On Monday, October 26, 2020 at 8:58:48 AM UTC-7, Jeroen Belleman wrote:
> On 2020-10-26 15:57, Phil Hobbs wrote:
> > On 10/26/20 9:35 AM, Jeroen Belleman wrote:
> >> While playing with polarizing filters, I found a plastic ruler that
> >> turns out to rotate the polarization angle of the light ...
> > There are quite a lot of optically-active plastics.

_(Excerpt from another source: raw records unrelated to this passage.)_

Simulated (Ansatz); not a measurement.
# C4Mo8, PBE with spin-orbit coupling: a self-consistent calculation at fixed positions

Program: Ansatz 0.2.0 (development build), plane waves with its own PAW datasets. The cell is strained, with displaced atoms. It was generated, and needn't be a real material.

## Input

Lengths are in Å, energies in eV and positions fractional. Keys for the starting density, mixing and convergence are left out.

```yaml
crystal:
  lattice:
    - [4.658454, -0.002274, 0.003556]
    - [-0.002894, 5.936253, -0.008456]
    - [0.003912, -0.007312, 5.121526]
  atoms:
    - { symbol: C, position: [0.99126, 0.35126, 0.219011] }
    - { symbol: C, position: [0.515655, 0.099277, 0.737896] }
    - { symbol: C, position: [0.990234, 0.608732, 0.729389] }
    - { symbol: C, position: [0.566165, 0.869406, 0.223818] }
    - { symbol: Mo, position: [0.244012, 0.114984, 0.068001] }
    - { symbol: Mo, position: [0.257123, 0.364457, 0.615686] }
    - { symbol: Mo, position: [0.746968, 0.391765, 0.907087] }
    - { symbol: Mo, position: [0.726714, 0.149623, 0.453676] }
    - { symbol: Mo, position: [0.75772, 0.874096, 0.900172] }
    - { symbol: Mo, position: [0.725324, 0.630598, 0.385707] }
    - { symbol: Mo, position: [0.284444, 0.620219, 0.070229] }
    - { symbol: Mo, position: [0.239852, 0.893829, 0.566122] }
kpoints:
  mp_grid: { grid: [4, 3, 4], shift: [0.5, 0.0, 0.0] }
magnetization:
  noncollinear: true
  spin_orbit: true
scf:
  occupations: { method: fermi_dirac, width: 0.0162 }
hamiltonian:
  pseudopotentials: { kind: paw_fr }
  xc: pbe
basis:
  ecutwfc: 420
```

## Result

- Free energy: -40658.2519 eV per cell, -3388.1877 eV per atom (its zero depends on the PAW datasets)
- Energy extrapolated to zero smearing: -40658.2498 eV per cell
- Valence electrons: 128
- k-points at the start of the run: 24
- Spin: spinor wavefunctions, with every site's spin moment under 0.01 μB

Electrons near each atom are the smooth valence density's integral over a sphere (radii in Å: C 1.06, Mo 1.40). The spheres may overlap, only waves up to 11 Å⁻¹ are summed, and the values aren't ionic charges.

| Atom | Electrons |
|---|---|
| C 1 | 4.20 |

> Just natural, white light. Some plastics show coloured fringes
> when inserted between two polarizing sheets, which is sort-of
> what I expected. This Chinese ruler is special: It rotates
> the polarization. Inserted between two parallel polarizers, it
> has four orientations spaced by 90 degrees where it blocks the
> light.
I think that means it's birefringent, i.e. has an orientation (probably
because the polymer was stretched in one direction as the sheet
was rolled out).
When linear polarized light has E-field parallel to the orientation,
the film is N wavelengths thick. When it is perpendicular, the film
is N+1/2 wavelengths thick. There are four inbetween orientations
that correspond to quarter-wave mismatched in two components, that make the
linear polarized light into circular polarized. Circular polarized isn't blocked
by the second linear polarizer.
Inexpensive acetate is the most likely material for a transparent ruler. Two layers
of acetate laminated around a printed film with the markings, perhaps?